Building an event grammar - understanding context

11 March 2014  •  Alex Dean

Here at Snowplow we recently added a new feature called “custom contexts” to our JavaScript Tracker (although not yet into our Enrichment process or Storage targets).

To accompany the feature release we published a User Guide for Custom Contexts - a practical, hands-on guide to populating custom contexts from JavaScript. We want to now follow this up with a post on the underlying theory of event context: what it is, how it is generated and why it is so useful for analytics. “Event context” isn’t a phrase widely used in the analytics industry - and you have to go back to our blog post Towards Universal Event Analytics for our first description of it:

Context. Not a grammatical term, but we will use context to describe the phrases of time, manner, place and so on which provide additional information about the action being performed: “I posted the letter on Tuesday from Boston

This was a good start but there is much more to be said about event context. In this blog post, we will cover the theory of event context, grounding it in some examples of context being collected or derived by Snowplow today. I’ll then look at some ideas around sources of context, followed by some notes on the relationship between context and prepositional objects. Finally I’ll conclude with some thoughts on why event context is so powerful for analytics:

  1. Event context: the theory
  2. Context and Snowplow today
  3. Sources of context
  4. One man’s context…
  5. The power of context

Event context: the theory

In our earlier blog post, Towards Universal Event Analytics, event context was a little crowded out by the entities (subjects and objects) and verbs which composed our event grammar:

grammar

Compared to the colourful entities and verbs, event context looked like simply “the intangible everything else” - the amorphous whitespace around our core event. Nothing could be further from the truth - event context is in fact tangible, easily recorded and hugely valuable for analysis.

Simply put, event context describes the environment and manner in which an event took place. There are strong parallels between our view of event context and the adverbial concept of “time, manner, place” used in human language to describe events. Context is used to describe, among other things:

  • Where an event took place - where in the physical world, or in which digital environment
  • When an event took place - either in absolute terms or relative to other events
  • How an event took place - in what manner did an event take place

In fact a large proportion of Snowplow’s existing Canonical Event Model is describing the context of the given event - as we will explore in the next section.
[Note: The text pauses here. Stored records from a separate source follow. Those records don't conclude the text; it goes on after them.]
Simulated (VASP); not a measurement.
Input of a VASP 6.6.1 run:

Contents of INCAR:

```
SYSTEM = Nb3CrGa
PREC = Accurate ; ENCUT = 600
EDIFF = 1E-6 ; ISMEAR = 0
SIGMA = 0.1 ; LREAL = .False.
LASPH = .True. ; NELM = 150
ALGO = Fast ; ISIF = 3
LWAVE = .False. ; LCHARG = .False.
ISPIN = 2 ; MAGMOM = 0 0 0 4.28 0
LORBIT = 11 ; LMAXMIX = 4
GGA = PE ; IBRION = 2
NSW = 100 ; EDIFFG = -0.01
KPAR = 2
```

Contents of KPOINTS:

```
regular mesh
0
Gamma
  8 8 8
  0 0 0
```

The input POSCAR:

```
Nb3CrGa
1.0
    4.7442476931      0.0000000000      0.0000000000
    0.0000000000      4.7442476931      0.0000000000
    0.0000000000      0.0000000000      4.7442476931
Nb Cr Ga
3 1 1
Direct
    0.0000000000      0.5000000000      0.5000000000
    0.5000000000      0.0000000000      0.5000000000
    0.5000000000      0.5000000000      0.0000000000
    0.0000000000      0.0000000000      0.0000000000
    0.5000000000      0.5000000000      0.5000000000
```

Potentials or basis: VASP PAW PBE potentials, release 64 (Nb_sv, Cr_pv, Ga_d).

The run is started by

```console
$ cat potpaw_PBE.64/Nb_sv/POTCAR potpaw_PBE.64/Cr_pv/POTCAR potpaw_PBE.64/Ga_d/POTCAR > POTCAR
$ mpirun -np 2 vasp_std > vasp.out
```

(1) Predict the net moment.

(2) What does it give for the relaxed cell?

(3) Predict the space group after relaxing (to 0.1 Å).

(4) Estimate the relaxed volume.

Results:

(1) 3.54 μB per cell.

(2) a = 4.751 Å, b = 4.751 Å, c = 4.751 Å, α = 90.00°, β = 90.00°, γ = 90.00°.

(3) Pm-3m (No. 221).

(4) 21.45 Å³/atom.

Context and Snowplow today

Today, our Canonical Event Model contains 98 fields, and by our reckoning 57 of those fields solely relate to event context in one form or another. Here is a brief summary of the context already present:

Context category Example fields Description
Temporal
  • dvce_tstamp
  • collector_tstamp
  • os_timezone
When this event took place
Geographical
  • geo_latitude
  • geo_longitude
  • geo_country
Where in the real-world this event took place
Environmental
  • platform
  • br_name
  • os_family
The computing environment in which this event took place
Narratorial
  • v_tracker
  • v_collector
  • v_etl
Who narrated this event (our data pipeline)
Antecedental
  • refr_urlpath
  • mkt_medium
  • mkt_campaign
What occurred prior to (and potentially caused) this event

As you can see, our Canonical Event Model is chock full of context! But not all of this context is created equal - in the next section we will explore where context comes from, and how reliable it is.

Sources of context

It might be natural to assume that all event context is captured at the point of creating (“tracking” in Snowplow language) an event. In fact things are not that simple - but we can think of context coming from three distinct sources:

  1. Primary context: context which was captured directly at the point of creating the event
  2. Secondary context: context can be captured further down the event pipeline, for example at the point of collecting the event
  3. Derived context: new context can be derived from existing primary or secondary context

To dive into a couple of examples:

Primary and secondary timestamps

For a simple comparison between primary and secondary context, consider our two event timestamps:

timestamps

Both of these are pieces of temporal context, but they originate from different places. And interestingly, they have very different reliability profiles and thus use-cases:

  • dvce_tstamp is set by the client’s system clock, which is frequently incorrect
  • collector_tstamp is set by the collector’s server clock, which is accurate but can only record when the event was collected, not created

Thus for absolute analyses across multiple users, collector_tstamp provides the best temporal information. However, this introduces some uncertainty around the ordering of events which happened close together, so for e.g. a funnel analysis tied to a specific user, dvce_tstamp would be the best temporal context.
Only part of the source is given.